As for me, I was glad to finally see a profusion of mayflowers in bloom on both sides of the path. I picked a stem of flowers and invited Ridley to smell them — one of the aromatic rituals of spring. He allowed me to put some behind his ear for a portrait photo. Maybe it is something from the 1960s, but for me that has never been gender specific behavior. Nature is too rich a treasury.

As we walked along, I spied a loon out in the middle of the lake. Then two. At one memorable stop next to a fallen red pine trunk that hung low out over the water, one of the loons gave a long wailing call, and Ridley looked out over the lake, captivated.

I hoped that a few bird generations into the future, the loons would call to him when he was my age. Then to his children.

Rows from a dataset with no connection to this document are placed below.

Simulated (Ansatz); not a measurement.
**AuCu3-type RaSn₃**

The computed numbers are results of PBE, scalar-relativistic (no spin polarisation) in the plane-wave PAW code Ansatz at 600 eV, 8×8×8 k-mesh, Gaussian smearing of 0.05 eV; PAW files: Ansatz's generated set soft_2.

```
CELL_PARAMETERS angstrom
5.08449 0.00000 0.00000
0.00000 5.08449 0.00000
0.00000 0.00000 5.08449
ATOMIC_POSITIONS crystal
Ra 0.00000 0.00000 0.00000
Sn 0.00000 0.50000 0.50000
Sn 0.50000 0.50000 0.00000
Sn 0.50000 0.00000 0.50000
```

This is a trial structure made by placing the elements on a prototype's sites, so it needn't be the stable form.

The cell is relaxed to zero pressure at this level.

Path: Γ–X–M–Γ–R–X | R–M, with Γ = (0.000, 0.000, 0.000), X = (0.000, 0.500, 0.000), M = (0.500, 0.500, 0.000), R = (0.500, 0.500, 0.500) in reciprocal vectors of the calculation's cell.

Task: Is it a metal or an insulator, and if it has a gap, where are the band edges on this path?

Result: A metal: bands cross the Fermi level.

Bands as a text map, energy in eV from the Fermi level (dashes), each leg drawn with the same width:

At the end of the lake, where the inlet brook flowed under a footbridge and widened into a dark pool before reaching the shore, Ridley found brief interest in attempting to move a section of white birch log that lay partly in the water, and partly on a muddy shore. It was too heavy, but he persisted until the log shifted a bit, sending out ripples into the pool.

A grandparent hopes that a child will send out ripples of benefit into the world as he matures into an adult.

We crossed the footbridge onto the trail down the east side of the lake, which is further back from the shore, and a walk through a hemlock forest. Crossing the next short footbridge, Ridley paused to sit on it, dangling his feet above a muddy brook. He loves mud the way adults love chocolate, and will walk right into it if practical. And sometimes when it is not. But this time he saw the sense in preserving dry feet, and we continued down the forest trail.

Finally we neared the state park's long white beach, and walked out onto it past a family enjoying the sandy shore during the pre-swimming season. By then Ridley had two walking sticks and held them like trekking poles. One was a fresh beaver stick, one was just a dead stick that he saw value in.

Reaching the car, we had to take both of these sticks home.

Left at that, it was the perfect Earth Day activity. But later, I made a phone call to get more inspiration about Earth Day. Sensing a general malaise in the population about continuing wars and environmental degradation around the globe, as well as a faltering focus on global warming, I decided to call an incurable optimist.

I called Paul Mayewski of the Climate Change Institute at the University of Maine. Recently he gave a talk at the Cook Memorial Library in Tamworth on climate change.

With my inquiry, he recalled the first Earth Day on April 22, 1970, and how there has been an interesting progression since then. There has been some progress. "We have reduced leaded gasoline and reduced acid rain," he pointed out. "One focus now is to slow down increasing greenhouse gasses."

A long time saying from the environmental movement still works very well for Mayewski. It is: "Think globally, Act locally."

He says that an environmentally conscientious path is a win/win situation for everyone. "Nobody wants to spend money on things that we don't need," he said. "The less fuel we use, the better off everybody is."

In his work, Mayewski has led more that 40 expeditions to the far corners of the world taking core samples of ice to study the weather of the past, and where it is heading today. With this experience under his belt, he offered me a final few words that implied that man is not separate from his environment. "It is time to be better to ourselves."